Building steam with international freight forwarding

Staff photo by Tim Barber The Steam Logistics management team includes, from left, Brook Cummings, director of exports; Jason Provonsha, chief executive officer; Steve Smith, vice president of customs brokerage, and Steve Cox, president and chief operating officer.

In only a dozens years, Access America Transport grew from its Chattanooga start in 2002 to a $600 million-a-year logistics handling company before it merged with Coyote Logistics in 2014. The combined company sold a year later to UPS for $2 billion.

The founders of Access America are using a similar model to build an international freight forwarding company known as Steam Logistics. In its first five years, Steam Logistics has grown 20-fold - a pace faster than what Access America did in its early days.

"We have a very unabashed goal of being a billion-dollar business," says Jason Provonsha, CEO of Steam Logistics.

Provonsha, 41, who was formerly head of corporate sales at Access America, joined Steam Logistics last year and was elevated to company CEO in September. His predecessor, the 44-year-old Steve Cox, was previously head of one of Access America's biggest sales offices and continues as president and chief operating officer.

Former Access America CEO Ted Alling said he started Steam Logistics two years before the Coyote sale after clients kept asking for the logistics handlers to get into the international market.

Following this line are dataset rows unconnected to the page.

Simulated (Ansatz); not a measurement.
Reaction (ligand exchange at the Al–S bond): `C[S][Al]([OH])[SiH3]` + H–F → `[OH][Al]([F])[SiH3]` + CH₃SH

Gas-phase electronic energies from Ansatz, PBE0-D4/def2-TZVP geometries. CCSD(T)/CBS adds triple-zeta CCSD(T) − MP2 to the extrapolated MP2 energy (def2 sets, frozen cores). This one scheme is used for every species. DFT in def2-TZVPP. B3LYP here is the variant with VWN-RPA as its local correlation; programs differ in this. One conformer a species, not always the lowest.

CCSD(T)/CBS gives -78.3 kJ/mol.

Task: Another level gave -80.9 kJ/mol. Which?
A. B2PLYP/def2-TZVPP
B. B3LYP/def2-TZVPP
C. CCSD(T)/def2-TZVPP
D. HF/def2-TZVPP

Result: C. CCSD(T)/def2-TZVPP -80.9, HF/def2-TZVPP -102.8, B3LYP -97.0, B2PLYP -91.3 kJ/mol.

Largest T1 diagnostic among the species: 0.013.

Alling and Access America co-founders Barry Large and Allan Davis put $600,000 into starting the new company, which began with 12 employees in an office in Warehouse Row. The company has grown to 35 employees and now operates out of an entire floor in the SmartBank building at Georgia Avenue and M.L. King Boulevard.

"Our model is very similar to Access America, except that everything is international," Provonsha says. "We're not doing anything domestically or with traditional truck brokerage. Every shipment involves air or ocean shipments, usually with truck delivery on the other end of the shipment."

Some shipments are port to port and some are door to door delivery. The company has employed web-based computer links to build an electronic bridge between its operations, customers and vendors all across the globe.

In August, Steam Logistics was certified by U.S. Customs and Border Protection as a partner in its Customs-Trade Partnership Against Terrorism (C-TPAT) program to protect the supply chain, identify security gaps and implement specific security measures and best practices.